I have done a lot of playing around with the filebeat config, and it currently looks like this:

# Needed for Graylog
fields_under_root: true
fields.collector_node_id: ${sidecar.nodeName}
fields.gl2_source_collector: ${sidecar.nodeId}


output.logstash:
   hosts: ["${user.graylog_host}:5044"]
path:
   data: ${sidecar.spoolDir!"/var/lib/graylog-sidecar/collectors/filebeat"}/data
   logs: ${sidecar.spoolDir!"/var/lib/graylog-sidecar/collectors/filebeat"}/log

filebeat.inputs:

- type: filestream
  id: dynamic-file-tracker
  paths:
    - /home/**/logs/**/
  
  parsers:
    - ndjson:
        target: ""
        add_error_key: true
        overwrite_keys: true
  json.keys_under_root: true
  json.add_error_key: true
  json.message_key: fields.message
  json.overwrite_keys: true
  

processors:
  - decode_json_fields:
      fields: ["timestamp", "fields", "filename", "level"]
      process_array: false
      max_depth: 2
      target: ""
      overwrite_keys: true
      add_error_key: true
  

close_inactive: 5m              
scan_frequency: 10s 
     

The files are saved as system files and not with the .json extension.

And the outputted fields I get looks like this:

The things I am trying to fix:

  1. The timestamp is coming from the time in which the log is being read, and not coming from the log itself, and I want to be able to replace it
  2. I am trying to replace the 'message' field with the 'field_message' field.
  3. When there are more fields within the "fields" key, then I want them to be disectted as there key only, not having field as a prefix. Eg: plugin field lives within "fields" and is displayed as "fields_plugin" not just plugin (This one I have to fix with pipelines, so the first two are the most important)
  4. I am trying to have this constantly import new logs as new lines are added to the file, to avoid repeated information

Any help in the right direction would be amazing

The fields here are the fields containing json that needs to be decoded. I dont think this processor actually does anything at the moment as I think the ndjson parser on the input is what's doing the json decoding:

- type: filestream
  id: dynamic-file-tracker
  paths:
    - /home/**/logs/**/
  
  parsers:
    - ndjson:
        target: ""
        add_error_key: true
        overwrite_keys: true

So I'd go ahead and remove the decode_json_fields processor as I dont think it's accomplishing anything.

For your specific questions -- your resultant document has both a @timestamp field and a timestamp field. To fix problem 1 and to pull the timestamp into @timestamp you'll use the Timestamp processor:

processors:
  - timestamp:
      field: "timestamp"

To swap field_message into message you'll first use the drop_fields processor and then use the rename processor. You have to use drop_fields first because rename cannot overwrite an existing field:

processors:
  - drop_fields:
      fields: ["message"]
  - rename:
      fields:
        - from: "field_message"
          to: "message"

Now, as I mention later, I dont actually believe that the field is called field_message right now, I think it's actually field.message, I think the underscore is something that graylog is adding, I think graylog might be replacing periods with underscores. So you may also want to try:

processors:
  - drop_fields:
      fields: ["message"]
  - rename:
      fields:
        - from: "field.message"
          to: "message"

for 3 the documents coming out of Beats are dotted so they will look like "fields": {"message": "my message"} , i think the underscores are something that Graylog is doing when it gets the structured object.

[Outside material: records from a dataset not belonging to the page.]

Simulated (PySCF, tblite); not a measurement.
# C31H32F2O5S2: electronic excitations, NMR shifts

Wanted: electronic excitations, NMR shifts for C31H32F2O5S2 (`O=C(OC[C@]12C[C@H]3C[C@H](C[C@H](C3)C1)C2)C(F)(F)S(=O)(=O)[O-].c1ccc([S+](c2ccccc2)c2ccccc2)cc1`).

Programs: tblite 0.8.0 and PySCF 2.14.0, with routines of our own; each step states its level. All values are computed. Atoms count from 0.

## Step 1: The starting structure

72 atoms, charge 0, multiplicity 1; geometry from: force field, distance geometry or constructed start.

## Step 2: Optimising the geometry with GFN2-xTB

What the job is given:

You can confirm this by using the console output Configure the Console output | Filebeat Reference [8.16] | Elastic like this:

output.console:
  pretty: true

This will print the parsed message to the screen so you can see what it looks like before it gets processed by Graylog.

I'm not sure I follow number 4 but using a wildcard in the filestream paths will ensure that new files placed on disk that match the glob get picked up.

Hi
Thankyou so much, I was able to get the message fixed which makes it easier to read. For the timestamp part, the '@timestamp' is now being updated to the correct one on the log, but the 'timestamp' field is still showing the time it gets ingested.

It might be confusing to leave it like this, so is there a fix for this. I have tried dropping the field inside the filbeat config, which breaks the config, as well as in a graylog pipeline, neither work.

- drop_fields:
        fields: ["message", "timestamp"]

For part 4 of my previous questions, I am trying to check for if the same file is replaced with one of the same name, but with different content, how do you get filebeat to read only the changes? Or should it be doing it automatically.

Thanks for all your help

Is the drop_fields processor after the timestamp processor? Can you share the full config you're running?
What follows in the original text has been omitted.